Conspiracy theorists picked a weird icon in Kennedy

John  Fitzgerald Kennedy is seen to many Americans as an icon. To many conspiracy theorists he is seen as their martyr; a man who was about to expose the crimes of the deep state and was killed by the deep state and their puppet agent Lyndon Baines Johnson so that they could continue with their […]

John  Fitzgerald Kennedy is seen to many Americans as an icon. To many conspiracy theorists he is seen as their martyr; a man who was about to expose the crimes of the deep state and was killed by the deep state and their puppet agent Lyndon Baines Johnson so that they could continue with their evil plans.
However, when I examined closer the record of John Fitzgerald Kennedy, I found myself puzzled at how these anti- CIA, anti- deep state conspiracy theorists could consider this man to be their martyred saint, when he did several things that these conspiracy theorists app-haul.
The first note is his relationship with the CIA. Now, it is true that he personally detested them and rejected a plan to blow up a US civilian airliner over Cuba and frame Castro for it. And it is also true that following news of his brother’s assassination, Robert F. Kennedy called the head of the CIA into his office and asked if they had anything to do with it.
Yet, despite all of this, Kennedy was President of the United States at the height of the cold war and needed the CIA to get his dirty work done. There are two major flash-points that illustrate this.
One is the Bay of Pigs Invasion, in which Kennedy had the CIA train Cuban exiles to overthrow the Castro government of Cuba, which backfired. The other is Kennedy ordering the CIA to assassinate South Vietnamese Leader Ngô Đình Diệm which guaranteed a victory for Viet Cong, as Ngô Đình Diệm, although corrupt, was an effective and legitimate leader.

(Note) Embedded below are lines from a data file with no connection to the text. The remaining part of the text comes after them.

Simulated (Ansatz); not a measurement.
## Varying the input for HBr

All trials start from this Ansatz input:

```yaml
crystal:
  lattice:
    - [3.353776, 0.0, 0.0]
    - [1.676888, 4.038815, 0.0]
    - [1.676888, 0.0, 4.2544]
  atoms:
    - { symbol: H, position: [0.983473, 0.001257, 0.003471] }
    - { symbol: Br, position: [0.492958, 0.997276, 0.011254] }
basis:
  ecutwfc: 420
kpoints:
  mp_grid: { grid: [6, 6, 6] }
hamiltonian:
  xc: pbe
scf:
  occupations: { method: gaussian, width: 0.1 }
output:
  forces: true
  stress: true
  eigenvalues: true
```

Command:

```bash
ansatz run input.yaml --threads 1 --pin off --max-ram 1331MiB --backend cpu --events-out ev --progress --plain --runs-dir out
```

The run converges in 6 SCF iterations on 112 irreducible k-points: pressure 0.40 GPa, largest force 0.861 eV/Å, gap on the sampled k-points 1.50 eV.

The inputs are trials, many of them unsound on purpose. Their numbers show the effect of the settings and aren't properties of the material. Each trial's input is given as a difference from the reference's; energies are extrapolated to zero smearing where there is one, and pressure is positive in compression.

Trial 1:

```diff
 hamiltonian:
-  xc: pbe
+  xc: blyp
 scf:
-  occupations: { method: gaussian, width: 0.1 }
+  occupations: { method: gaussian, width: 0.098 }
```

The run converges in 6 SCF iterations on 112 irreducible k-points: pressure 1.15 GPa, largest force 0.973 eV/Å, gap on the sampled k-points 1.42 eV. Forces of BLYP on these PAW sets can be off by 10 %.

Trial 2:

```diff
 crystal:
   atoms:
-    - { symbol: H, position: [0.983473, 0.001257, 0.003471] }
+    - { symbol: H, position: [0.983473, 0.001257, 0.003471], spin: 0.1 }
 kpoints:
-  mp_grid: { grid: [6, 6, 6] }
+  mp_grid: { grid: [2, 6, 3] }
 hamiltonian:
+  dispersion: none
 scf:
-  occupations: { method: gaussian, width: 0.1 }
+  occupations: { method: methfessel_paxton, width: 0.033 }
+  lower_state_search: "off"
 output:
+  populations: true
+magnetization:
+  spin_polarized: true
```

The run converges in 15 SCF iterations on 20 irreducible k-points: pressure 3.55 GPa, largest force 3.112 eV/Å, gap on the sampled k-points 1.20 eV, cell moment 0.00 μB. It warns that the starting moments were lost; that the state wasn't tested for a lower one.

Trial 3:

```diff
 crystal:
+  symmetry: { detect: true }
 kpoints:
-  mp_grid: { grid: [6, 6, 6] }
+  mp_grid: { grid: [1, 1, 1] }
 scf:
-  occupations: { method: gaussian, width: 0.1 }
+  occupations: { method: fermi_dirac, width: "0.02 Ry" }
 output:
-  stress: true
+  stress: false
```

Vietnam is another element of the Kennedy that conspiracy theorists seem to seemingly conveniently overlook. I have often heard the claim by conspiracy theorists that Kennedy was killed so that Lyndon Johnson could go to war in Vietnam, excluding one big elephant in the room; Although it is true that Johnson started an all-out war against North Vietnam, it was not Johnson who escalated American involvement in Vietnam, but Kennedy, who sent thousands of advisers to train the South Vietnamese forces, and these United States forces even engaged in battles against the Viet Cong. Had Kennedy not been assassinated, history would not have changed, American bombing of Hanoi and communist targets in Laos, Cambodia, and Thailand would have occurred anyway when it did.
All in all, JFK is not worthy of martyrdom, and anyone who claims so otherwise is doing his administration a serious disservice.